The Hidden Cost Of College: Rising Student Fees

Jeffrey Sellingo:

With tuition bills arriving as the fall semester starts, students and parents might notice a line with a pretty big number next to it: student fees.

During their college search, many prospective students tend to pay attention to tuition. But in the last decade, fees have started to make up a larger share of the overall bill, particularly at public campuses. Since 2000, student fees have actually grown faster than tuition in percentage terms. Fees rose 95 percent at public four-year colleges (and 61 percent at private colleges), according to a study by Robert Kelchen, an assistant professor of higher education at Seton Hall University. Because the sticker price is often much lower at a public college than a private institution, the hike in student fees hasn’t gone unnoticed.

“Student fees have traditionally been used to fund specific campus programs such as student unions and recreational facilities,” Kelchen wrote in his study, “but the number and types of fees have increased substantially over the past two decades.”

Those include technology fees, library fees, and athletics fees. Nearly half of all subsidies public universities provide to athletics programs come from student fees. Public colleges like using fees when they need to raise overall prices because they typically get to keep the revenue generated from fees, unlike tuition dollars which are sometimes funneled through state coffers. What’s more, students usually get to vote on new fees or fee increases. Many of these measures easily pass because the students who vote mostly have graduated by the time the fees are in place.

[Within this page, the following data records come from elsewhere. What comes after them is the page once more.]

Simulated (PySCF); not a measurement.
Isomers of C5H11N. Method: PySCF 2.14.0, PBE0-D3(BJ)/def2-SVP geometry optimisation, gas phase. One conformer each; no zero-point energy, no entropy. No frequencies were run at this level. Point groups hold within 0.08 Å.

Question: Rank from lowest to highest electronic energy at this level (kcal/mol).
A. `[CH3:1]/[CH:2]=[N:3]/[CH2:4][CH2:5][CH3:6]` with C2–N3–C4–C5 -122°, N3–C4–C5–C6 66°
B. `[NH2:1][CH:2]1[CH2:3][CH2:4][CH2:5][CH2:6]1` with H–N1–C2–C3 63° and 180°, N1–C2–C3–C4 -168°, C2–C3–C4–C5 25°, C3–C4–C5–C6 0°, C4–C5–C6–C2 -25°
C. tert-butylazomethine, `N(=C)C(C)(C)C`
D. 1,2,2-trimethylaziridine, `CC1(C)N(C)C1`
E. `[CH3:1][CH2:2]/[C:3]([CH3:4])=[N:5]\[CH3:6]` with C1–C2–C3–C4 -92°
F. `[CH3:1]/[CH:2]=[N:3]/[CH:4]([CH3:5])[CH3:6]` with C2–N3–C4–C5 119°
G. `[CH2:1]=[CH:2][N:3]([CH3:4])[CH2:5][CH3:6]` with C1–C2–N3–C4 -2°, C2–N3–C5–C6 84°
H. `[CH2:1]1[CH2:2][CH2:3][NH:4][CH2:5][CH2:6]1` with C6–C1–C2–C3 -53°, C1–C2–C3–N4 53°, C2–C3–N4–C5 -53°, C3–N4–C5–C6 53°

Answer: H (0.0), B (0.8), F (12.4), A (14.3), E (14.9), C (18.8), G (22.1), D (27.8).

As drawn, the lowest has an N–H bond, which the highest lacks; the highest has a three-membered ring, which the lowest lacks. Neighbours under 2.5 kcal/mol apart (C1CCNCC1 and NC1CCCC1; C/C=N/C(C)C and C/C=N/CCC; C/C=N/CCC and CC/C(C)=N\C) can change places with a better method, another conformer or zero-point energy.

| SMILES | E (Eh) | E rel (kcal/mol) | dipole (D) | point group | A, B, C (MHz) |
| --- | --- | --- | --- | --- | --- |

As Kelchen noted in his study, fees are a popular way to pay for amenities, such as recreation centers and student unions, needed to keep up with competitors. This arms race on so-called consumption amenities—so named because have no lasting value for students—helps attract relatively low-achieving, high-income applicants who do not receive large financial-aid packages, according to researchers, but raises the cost for everyone else, especially low-income students struggling to pay bills.